11/19/2013 c6 Kaleidophoenix
Another conversation between Teresa and Toloth! Teresa ties in what she was talking about in their previous meeting about the nature of the Trinity with what she is talking about now—Jesus' sacrifice. Also, the conversation about evil and its existence was well done. Teresa trying to fit in some humor was funny, especially after it fell flat. Teresa's last words to Toloth this chapter set up a bit of conflict between them. She's right, of course, but Toloth won't want to accept that. Good chapter, and I'll see you next one.
11/19/2013 c5 Kaleidophoenix
So, Toloth wrestles with the fact that the Yeerks may not be as superior as he thought they were. Lissim is introduced, and Toloth starts to give excuses. Teresa is obviously having an effect not only on Gef but on Toloth as well. I liked how Toloth was analyzing how the explanation of the Trinity could have come about. Eventually he deduces what he doesn't want to believe. Either the Humans are smarter than Yeerks, or that there really is a God. Neither answer is acceptable to Toloth, so he tries to get around it in his thoughts, but it'll be back.
11/16/2013 c4 Kaleidophoenix
Ah, the answer seeking begins. Teresa's explanation of the Trinity was one I hadn't heard before, and I like it a lot. The Person vs. Nature thing makes a lot of sense. Anyway, Teresa is starting in the right place—with Jesus. People tend to react differently to Christianity than they do to Jesus. It's a stigma.

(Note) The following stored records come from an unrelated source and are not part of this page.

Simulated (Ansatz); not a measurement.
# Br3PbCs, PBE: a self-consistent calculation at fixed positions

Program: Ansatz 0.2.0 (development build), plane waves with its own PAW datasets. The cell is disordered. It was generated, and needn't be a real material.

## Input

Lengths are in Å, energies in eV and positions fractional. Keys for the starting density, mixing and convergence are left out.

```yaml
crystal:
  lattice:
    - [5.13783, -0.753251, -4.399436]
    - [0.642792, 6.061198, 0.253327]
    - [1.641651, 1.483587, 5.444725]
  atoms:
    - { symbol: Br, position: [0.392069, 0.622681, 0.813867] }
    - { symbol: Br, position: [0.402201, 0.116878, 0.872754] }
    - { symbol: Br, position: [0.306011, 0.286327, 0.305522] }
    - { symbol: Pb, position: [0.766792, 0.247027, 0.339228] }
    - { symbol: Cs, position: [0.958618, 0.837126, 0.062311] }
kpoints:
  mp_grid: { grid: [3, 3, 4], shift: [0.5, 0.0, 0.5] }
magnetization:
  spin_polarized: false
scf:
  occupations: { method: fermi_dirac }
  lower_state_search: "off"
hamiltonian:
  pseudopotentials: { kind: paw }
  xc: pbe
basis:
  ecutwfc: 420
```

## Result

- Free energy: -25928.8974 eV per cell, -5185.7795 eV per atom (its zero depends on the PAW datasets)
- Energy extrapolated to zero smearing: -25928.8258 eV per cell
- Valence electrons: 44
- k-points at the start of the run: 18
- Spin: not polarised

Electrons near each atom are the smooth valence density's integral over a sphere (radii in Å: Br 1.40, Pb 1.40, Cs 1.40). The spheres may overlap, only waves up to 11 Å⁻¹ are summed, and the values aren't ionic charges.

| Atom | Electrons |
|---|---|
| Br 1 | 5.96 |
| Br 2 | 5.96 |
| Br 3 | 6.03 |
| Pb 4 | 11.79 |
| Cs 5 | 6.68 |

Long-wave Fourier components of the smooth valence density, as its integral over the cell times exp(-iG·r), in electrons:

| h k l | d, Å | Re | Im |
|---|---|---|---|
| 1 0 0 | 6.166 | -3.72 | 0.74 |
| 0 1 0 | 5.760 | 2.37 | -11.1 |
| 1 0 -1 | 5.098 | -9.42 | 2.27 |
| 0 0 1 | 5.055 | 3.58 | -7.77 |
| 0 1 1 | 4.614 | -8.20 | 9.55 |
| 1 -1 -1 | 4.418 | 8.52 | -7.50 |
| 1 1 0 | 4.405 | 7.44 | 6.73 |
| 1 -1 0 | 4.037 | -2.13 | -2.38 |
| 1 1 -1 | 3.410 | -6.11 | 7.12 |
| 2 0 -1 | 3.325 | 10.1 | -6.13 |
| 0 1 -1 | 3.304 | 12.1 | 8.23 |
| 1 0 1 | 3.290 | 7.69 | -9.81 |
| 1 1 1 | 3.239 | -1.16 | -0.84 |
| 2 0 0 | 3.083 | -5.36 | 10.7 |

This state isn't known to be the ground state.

Moving on, the conversation did flow well, and Toloth's questions were well placed. Teresa is also trying to figure out what to say to him as well, and even though she's a bit out of her comfort zone at first, she becomes a bit more comfortable later.

Also, I liked the last sentence of this chapter. It really does show the power that the gospel has over a person. They are a new creation, one that focuses on the treasures in heaven, rather than the ones on earth. I'm rambling. I'll stop. I'm getting rather tired, so I shall continue this later.
11/16/2013 c3 Kaleidophoenix
And...introducing the Yeerks! Malcar and Toloth are two opposites when it comes to infestation, it seems. Malcar seems to be a bit more scathing, while Toloth is a bit more relaxed; though, as they are both Yeerks, they still have that natural Yeerk pride.

I did notice two sentences that seemed off. The first is when Malcar says, "The truth of the matter was that nothing Malcar did could so irritate Teresa as Teresa's tendency to, when left alone, to surrender uncomplainingly, and "offer it up" irritated Malcar."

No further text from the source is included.